Q:
I have been using ProcessText code sample on PDF files for some time
and it works perfectly. I just ran across a PDF file today that this
routine is not picking up the text/chars as they are displayed in the
PDF file when viewed with the Adobe Reader. It finds the text but the
(char)char_code is all garbage.
Here is my code routine:
private void ProcessText(ElementReader page_reader)
{
Element element;
while ((element = page_reader.Next()) != null)
{
switch (element.GetType())
{
case Element.Type.e_text_end:
// Finish the text block
return;
case Element.Type.e_text:
{
GState gs = element.GetGState();
ColorSpace cs_fill =
gs.GetFillColorSpace();
ColorPt fill = gs.GetFillColor();
ColorPt outc = new ColorPt();
cs_fill.Convert2RGB(fill, outc);
ColorSpace cs_stroke =
gs.GetStrokeColorSpace();
ColorPt stroke = gs.GetStrokeColor();
Font font = gs.GetFont();
// Use element.GetCTM() if you are
interested in the CTM
// (current transformation matrix).
Matrix2D ctm = element.GetCTM();
Matrix2D text_mtx =
element.GetTextMatrix();
Matrix2D mtx = ctm * text_mtx;
double font_sz_scale_factor =
System.Math.Sqrt(mtx.m_b * mtx.m_b + mtx.m_d * mtx.m_d);
double font_size = gs.GetFontSize();
ColorPt font_color = gs.GetFillColor();
ColorSpace cs = gs.GetFillColorSpace();
ColorPt rgb = new ColorPt();
cs.Convert2RGB(font_color, rgb);
double x, y;
int char_code;
CharIterator end = element.CharEnd();
for (CharIterator itr =
element.CharBegin(); itr != end; itr.Next())
{
//Console.Write("Character code: ");
char_code = itr.Current().char_code;
//Console.Write((char)char_code);
x = itr.Current().x; // character
positioning information
y = itr.Current().y;
// To get the exact character
positioning information you need to
// concatenate current text matrix
with CTM and then multiply
// relative postitioning coordinates
with the resulting matrix.
//
mtx = ctm * text_mtx;
mtx.Mult(ref x, ref y);
char_code = char_code;
try
{
Console.WriteLine("(" +
char_code.ToString() + ") " + (char)char_code + " Position: x={0:f}
y={1:f}", x, y);
}
catch { }
}
break;
}
}
}
}
------
A:
'char_code' does not necessarily correspond to ASCII or Unicode value.

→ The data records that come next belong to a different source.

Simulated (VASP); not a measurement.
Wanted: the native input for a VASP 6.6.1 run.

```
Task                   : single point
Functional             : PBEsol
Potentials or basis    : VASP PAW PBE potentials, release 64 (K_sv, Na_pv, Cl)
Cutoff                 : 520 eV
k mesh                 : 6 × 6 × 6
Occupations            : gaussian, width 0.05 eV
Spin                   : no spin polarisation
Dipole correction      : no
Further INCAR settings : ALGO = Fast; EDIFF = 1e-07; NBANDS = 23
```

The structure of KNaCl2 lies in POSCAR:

To obtain Unicode value you can use font.MapToUnicode() method:
In C++:
Unicode uni;
int uni_sz;
bool unicode_available = font.MapToUnicode(char_code, uni, uni_sz,
1);
In C#:
char val = 0;
int [] uni = new int[1];
int uni_sz;
if (font.MapToUnicode(char_code, uni, 1, ref uni_sz)) {
val = uni[0];
}
Alternatively you can use element.GetTextString() method which will
directly return the Unicode translation.